Open Letter to Sharon (January 7, 2017)
Almost all my earliest memories involve words. In elementary school, you couldn't so much as check out a book without running into this scrawny kid with circular glasses tucked away in whichever nook or cranny in the library was currently unoccupied, pouring over the latest Magic Tree House series. At that point, I was pretty much as much of a permanent fixture of the library as the lamp next to me, and returning books required the immense effort of hauling a backpack on wheels to school- yes, the kind that people take through security check at the airport. Whereas my cousins brought ps4's to extended family dim sum lunches, my contraband of choice was a smuggled novel, which was strategically placed on my lap to allow me to perform the dangerous balancing act of navigating my har gao into my mouth with one hand while leafing through the last riveting page of whichever Agathie Christie novel I happened to be on, a habit which I can't say I've shrugged off entirely.

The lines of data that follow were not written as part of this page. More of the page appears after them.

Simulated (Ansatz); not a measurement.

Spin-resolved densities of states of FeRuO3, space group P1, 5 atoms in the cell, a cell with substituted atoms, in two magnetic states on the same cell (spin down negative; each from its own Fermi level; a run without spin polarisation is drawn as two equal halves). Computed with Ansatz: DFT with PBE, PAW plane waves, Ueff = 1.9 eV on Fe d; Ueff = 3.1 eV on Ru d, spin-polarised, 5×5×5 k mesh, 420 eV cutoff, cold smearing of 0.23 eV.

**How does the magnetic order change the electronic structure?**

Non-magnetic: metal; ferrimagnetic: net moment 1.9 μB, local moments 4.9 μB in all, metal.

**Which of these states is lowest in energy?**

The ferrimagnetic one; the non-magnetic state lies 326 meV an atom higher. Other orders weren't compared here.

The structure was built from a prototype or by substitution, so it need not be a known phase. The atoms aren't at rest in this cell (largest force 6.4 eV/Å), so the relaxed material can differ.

Never being much of a numbers kind of girl, I would try to finagle my way through algebra and calculus by writing out long-winded responses, or alternative responses (guess we have more in common than it appears, D Trump!). I grew up not feeling the full weight of classical literature, or perhaps I only felt suffocated by many classics, which sometimes seemed like an unnecessarily long drawn out discussion at an English tea party. With the exception of my homies Steinbeck and Hemingway, I had difficulty parsing through the work of classic literary giants like Virgina Wolfe and John Keats, choosing instead to spend my time poring over books sometimes on the -(God forbid!) New York Times' bestseller's list- which lacked all the timeless literary flair, but which pulled at my heartstrings all the same. I probably just violated the gods of the writers’ code by so much as thinking that thought alone. Oops, sorry Virginia.
In high school, I had less time to pursue reading for leisure. I was considered a decent writer— a prolific one who, when given a 12 page paper assignment, would end up producing the sequel to the Book of Thor.* Being concise has never been my forte. Fast forward to college, and my love for words was the only steadfast kind of love in a bizarre microcosm of emotionally- vulnerable- 20- year- old -somethings- with- raging- hormones. At Tufts, I was exposed to the barren, cold world of empirical, analytical writing through the lens of political theory and social science. I traded any semblance of an authentic voice for an impersonal, cut-and-dry research writing style so long as it kept my professors happy and my grades afloat.
My voracious appetite for words hasn't really diminished. But what my four years of "higher education" made me realise, apart from the fact that I would likely have to sell my kidney in order to put my future kids through school, was that what makes writing “good” is not superfluous, elevated ivory tower prose and or even beautiful, flowy language. What makes good writing “good” is how, even after cutting out all the fluff and stripping the words down to the bone, the nitty-gritty message of the words conveyed—with all their round and sharp edges—still gets through to someone. Not many people; just one person is enough. Equally important is the “stickiness” of your writing. If you can communicate nuances to someone and do it in plain layman terms, then you’re already halfway there to “timeless.”
So, with all this said, you may be asking, how does this autobiography/ stream of consciousness relate to anything at all ? To be completely honest, I’m not even sure myself. For someone who’s picked up writing again after an embarrassingly long hiatus, this feels like finding a pair of boyfriend jeans I’ve misplaced but which no longer fits. This open letter to myself serves as a two-fold reminder for me to 1) not let my perfectionist mentality become a mental block, and 2) not take writing (and life, for that matter) so seriously. To have fun with it, bend the rules, smear paint on the wall (literally and figuratively), and try out different things. Separately, this is a reminder to myself to swallow my pride and perfectionist thinking and take criticism as it comes. I figure that with the New Year, it’s about time I start reclaiming something for myself. So without further ado, I invite you to get cozy with me and explore my musings, everything from the best hamburgers in town to my views on politicizing social media.
* Sorry, Mrs. Martin, for making you read a dissertation on Buddhism in World Religions class in 7th grade.